GTO featured on NPR's All Things Considered

10th July 2011

Today the Ghost Train Orchestra was featured on NPR's All Things Considered. Patrick Jarenwattanan spoke to host Guy Raz about jazz tribute albums. You can hear the segment on NPR's jazz blog and hear a preview of our album Hothouse Stomp.


NPR picks best jazz albums of 2011 (so far)

1st July 2011

Patrick Jarenwattananon solicits inputs from readers and gives his own selections on the best jazz from 2011 so far. Our album Hothouse Stomp is mentioned and previewed. You can read the whole article here.


"Powerhouse Stomp" at Highline Ballroom June 29

27th June 2011

We'll be performing at a fun event called "Powerhouse Stomp" at the Highline Ballroom in Manhattan on Wednesday June 29 presented in conjunction with Dances of Vice and the Blue Note Jazz Festival. On this show, a tribute to classic cartoons, we'll be performing the music of Carl Stalling (composer most famous for his work for Warner Brothers Looney Tunes cartoons), Sammy Timberg (the composer for the Fleischer Brothers cartoons such as Popeye and Betty Boop), and Raymond Scott (who wrote not a note for cartoons but whose music was adapted for cartoons by Carl Stalling.) Here's a fantastic medley of Stalling's many variations of Raymond Scott's "Powerhouse" in the Looney Tunes cartoons assembled by Jeff Winner and Irwin Chusid. My personal favorites are "Duck Dodgers in the 24 1/2 Century" (at 0:32) and "Early to Bet" (at 1:55).


On The Genius of Hartzell "Tiny" Parham

25th May 2011

tinyparham-md.jpgHartzell "Tiny" Parham stands out as one of the most original composers for the jazz orchestra as it was being developed in the late 1920s. Parham was one of the four bandleader/composers I selected to cover for the new Ghost Train Orchestra CD Hothouse Stomp. When we were putting together the CD of material, I asked illustrator Molly Crabapple to work up some illustrations of the bandleaders for the booklet. She provided this illustration at left and really knocked it out of the park. Last month I spoke with NPR's Terry Gross a bit about Tiny Parham and she played our version of his piece "Voodoo" on NPR. You can hear it here.

Born in Canada in 1900, Hartzell, ironically nicknamed "Tiny" (one record noted he weighed well over 300 pounds) got his start in Kansas City as a pianist and began touring with territory bands until making his way to Chicago in 1926, where he worked as an arranger and recorded piano on a few blues recordings with Ma Rainey and Hattie McDaniels. He played organ and piano in the vaudeville houses, most notably the Savoy Ballroom.

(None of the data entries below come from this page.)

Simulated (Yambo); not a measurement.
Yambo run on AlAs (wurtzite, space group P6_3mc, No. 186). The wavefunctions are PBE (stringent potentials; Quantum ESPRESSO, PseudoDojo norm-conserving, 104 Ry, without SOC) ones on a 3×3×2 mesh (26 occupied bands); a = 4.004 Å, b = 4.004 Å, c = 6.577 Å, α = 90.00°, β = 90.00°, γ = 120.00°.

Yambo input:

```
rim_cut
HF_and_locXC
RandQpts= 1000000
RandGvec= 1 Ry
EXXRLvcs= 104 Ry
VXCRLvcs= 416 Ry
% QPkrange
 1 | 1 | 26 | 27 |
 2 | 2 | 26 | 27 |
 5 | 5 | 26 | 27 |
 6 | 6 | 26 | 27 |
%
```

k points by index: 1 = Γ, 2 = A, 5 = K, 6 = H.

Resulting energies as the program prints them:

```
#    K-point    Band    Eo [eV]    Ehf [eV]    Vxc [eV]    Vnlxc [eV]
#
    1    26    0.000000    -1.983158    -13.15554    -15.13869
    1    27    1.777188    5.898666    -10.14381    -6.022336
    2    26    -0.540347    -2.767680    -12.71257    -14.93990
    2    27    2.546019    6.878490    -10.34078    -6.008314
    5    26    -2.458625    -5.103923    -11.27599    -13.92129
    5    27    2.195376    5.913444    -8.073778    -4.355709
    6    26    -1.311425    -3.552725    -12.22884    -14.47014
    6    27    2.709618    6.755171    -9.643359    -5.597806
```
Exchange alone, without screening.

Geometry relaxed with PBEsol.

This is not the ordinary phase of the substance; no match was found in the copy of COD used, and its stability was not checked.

tinyparhamandhismusicians-md.jpg It was during this time that he cut 38 sides for Victor with his own orchestra under the name of Tiny Parham and His Musicians. These recordings left quite an impression on me. His use of violin on the melody in the high register combined with slow, lumbering low brass lines created an atmosphere rivaled only by Ellington. His music is at turns atmospheric, creepy, and beautiful. Most of the musicians he recorded with are not well-known, with the exception of banjoist Papa Charlie Jackson and the great bassist/photographer Milt Hinton, who played tuba on at least one recording (one of his first recordings, I think).

After the band disbanded in the late 1930s Tiny found work playing organ in a Chicago roller-skating rink. He died in a dressing room in Milwaukee during a show in 1943 at the age of 43, not surprisingly, due to his weight. It's hard to believe that Tiny Parham is not more well-known. His compositions for the jazz orchestra were some of the most original pieces of the time; a Tiny Parham piece is instantly recognizable.

One of the first pieces of music of Tiny's that really blew me away was a piece from 1928 called "Voodoo". It has an exotic element to it in the toms and the band does this unison moaning thing at the end. It's creepy, atmospheric stuff. I remember listening to that and immediately wanting to bring it to people's consciousness again live. My interpretation was to underline the exotic nature of it by adding the saw and adding more voices at the end, and it's always a real crowd-pleaser live.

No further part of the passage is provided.